EXCLUSIVE: After brokering over 30 film and TV option deals for articles from The New York Times since signing the daily as a client, ICM has just signed New York Magazine. It will rep the magazine in all areas to broaden its reach in Hollywood. Under the tenure of editor-in-chief Adam Moss, the magazine is a good read and has won 17 National Magazine Awards. Much like The Times does, New York Mag will share in the revenue and would receive credit in any film made from its articles. There is a wide gulf between an option deal and an actual film, but more and more publications have been getting in on the action over the past several years. Some prominent writers are able to retain screen rights, and they still have agents make deals that the publications don’t share.
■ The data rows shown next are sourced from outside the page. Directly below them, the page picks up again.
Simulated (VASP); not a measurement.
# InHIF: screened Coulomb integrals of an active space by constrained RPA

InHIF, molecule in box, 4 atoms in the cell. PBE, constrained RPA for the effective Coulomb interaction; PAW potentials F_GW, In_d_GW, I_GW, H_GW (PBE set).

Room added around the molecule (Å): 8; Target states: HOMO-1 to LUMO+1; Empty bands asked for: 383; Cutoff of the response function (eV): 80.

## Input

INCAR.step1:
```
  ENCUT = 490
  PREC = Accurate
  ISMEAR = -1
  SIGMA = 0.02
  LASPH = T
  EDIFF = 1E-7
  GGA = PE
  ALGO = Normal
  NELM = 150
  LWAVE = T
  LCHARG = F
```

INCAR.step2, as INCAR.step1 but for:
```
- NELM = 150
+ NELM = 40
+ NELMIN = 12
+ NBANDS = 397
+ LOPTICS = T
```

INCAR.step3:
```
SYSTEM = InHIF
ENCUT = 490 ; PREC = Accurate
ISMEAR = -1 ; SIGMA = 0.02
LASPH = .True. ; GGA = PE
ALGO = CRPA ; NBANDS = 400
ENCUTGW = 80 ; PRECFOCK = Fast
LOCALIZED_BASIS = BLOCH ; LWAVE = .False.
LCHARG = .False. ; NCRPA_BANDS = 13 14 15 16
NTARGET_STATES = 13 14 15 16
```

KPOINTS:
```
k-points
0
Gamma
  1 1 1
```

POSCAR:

New York Magazine does have a track record for articles on Gotham-centric subjects being turned into films. The TV series Taxi was based on Mark Jacobson’s article Night-Shifting for the Hip Fleet; the John Travolta-starrer Saturday Night Fever was hatched from Nik Cohn’s article Tribal Rites of the New Saturday Night; Goodfellas came from a Nicholas Pileggi article based on the book Wiseguy; American Gangster came from Jacobson’s feature The Return of Superfly; and Grey Gardens was in part inspired by the Gail Sheehy article The Secret of Grey Gardens.


There’s a part of me — the writer in me — that sees this as off-putting and, well, bullshit. If you’re a good writer, a real writer, or even a creative thinker, you can find a story in ANYTHING. So why not just have agencies comb through every newspaper and magazine for television/film ideas, then hire their own writers to script them? Shouldn’t independent producers be the ones doing this — that is, if a producer is looking for an idea, he combs through the pages of periodicals or other outlets in search of something, then brings it to his agent, or tries to put it together himself after obtaining the article’s rights. There is something disingenuous to me about an agency basically making claim to every article in a magazine or newspaper, which
1. Takes away the power of someone to read the article themselves, get a story idea from it, then try to write something based on it only to find out it’s already owned.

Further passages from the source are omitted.